Search code examples
nlpstanford-nlpsyntaxnet

How to process tree that i got from syntaxnet?(conll format)


I guess that i need Semgrex from edu.stanford.nlp package. For this task i need to construct Tree from edu.stanford.nlp.trees.Tree and process that tree like

import edu.stanford.nlp.semgraph.semgrex.SemgrexMatcher;
import edu.stanford.nlp.trees.Tree;
import edu.stanford.nlp.semgraph.SemanticGraphFactory;

public class SemgrexDemo  {
    public static void main(String[] args) {
        Tree someHowBuiltTree;//idnt know how to construct Tree from conll
        SemanticGraph graph = SemanticGraphFactory.generateUncollapsedDependencies(someHowBuiltTree);
        SemgrexPattern semgrex = SemgrexPattern.compile("{}=A <<nsubj {}=B");
        SemgrexMatcher matcher = semgrex.matcher(graph);
    }
}

Actually i need some suggestions about how to constract tree from conll.


Solution

  • You want to load a SemanticGraph from your CoNLL file.

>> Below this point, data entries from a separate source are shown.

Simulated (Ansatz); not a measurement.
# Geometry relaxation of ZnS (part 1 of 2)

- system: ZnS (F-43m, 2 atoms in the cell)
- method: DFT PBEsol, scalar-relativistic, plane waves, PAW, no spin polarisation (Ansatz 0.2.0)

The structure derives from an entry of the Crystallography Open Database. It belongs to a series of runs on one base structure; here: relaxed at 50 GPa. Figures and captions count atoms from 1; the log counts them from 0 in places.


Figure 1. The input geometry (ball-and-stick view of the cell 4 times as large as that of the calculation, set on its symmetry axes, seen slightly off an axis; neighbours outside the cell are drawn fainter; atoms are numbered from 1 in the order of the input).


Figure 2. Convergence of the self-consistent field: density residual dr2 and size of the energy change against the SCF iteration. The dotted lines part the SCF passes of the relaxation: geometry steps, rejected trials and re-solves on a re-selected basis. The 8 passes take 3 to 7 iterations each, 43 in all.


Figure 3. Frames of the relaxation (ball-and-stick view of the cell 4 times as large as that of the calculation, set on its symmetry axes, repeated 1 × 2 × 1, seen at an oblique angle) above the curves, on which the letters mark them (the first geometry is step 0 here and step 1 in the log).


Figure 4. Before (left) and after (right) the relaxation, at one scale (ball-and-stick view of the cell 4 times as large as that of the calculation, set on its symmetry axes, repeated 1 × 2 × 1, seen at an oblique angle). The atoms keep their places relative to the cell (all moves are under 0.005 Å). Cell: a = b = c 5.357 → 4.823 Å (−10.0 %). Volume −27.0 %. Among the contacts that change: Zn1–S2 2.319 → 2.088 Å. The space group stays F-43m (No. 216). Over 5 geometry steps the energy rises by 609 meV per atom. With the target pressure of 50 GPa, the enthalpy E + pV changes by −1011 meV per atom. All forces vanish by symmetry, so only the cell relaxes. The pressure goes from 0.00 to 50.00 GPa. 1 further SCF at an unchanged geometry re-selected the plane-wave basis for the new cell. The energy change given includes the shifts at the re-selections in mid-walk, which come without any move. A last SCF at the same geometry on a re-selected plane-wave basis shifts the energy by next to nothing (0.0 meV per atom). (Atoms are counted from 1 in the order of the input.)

    import edu.stanford.nlp.trees.ud.ConLLUDocumentReader;
    ...
    
    CoNLLUDocumentReader reader = new CoNLLUDocumentReader();
    Iterator<SemanticGraph> it = reader.getIterator(IOUtils.readerFromString(conlluFile));
    

    This will produce an Iterator that will give you a SemanticGraph for each sentence in your file.

    It is an open research problem to generate a constituency tree from a dependency parse, so there is no way in Stanford CoreNLP to do that at this time to the best of my knowledge.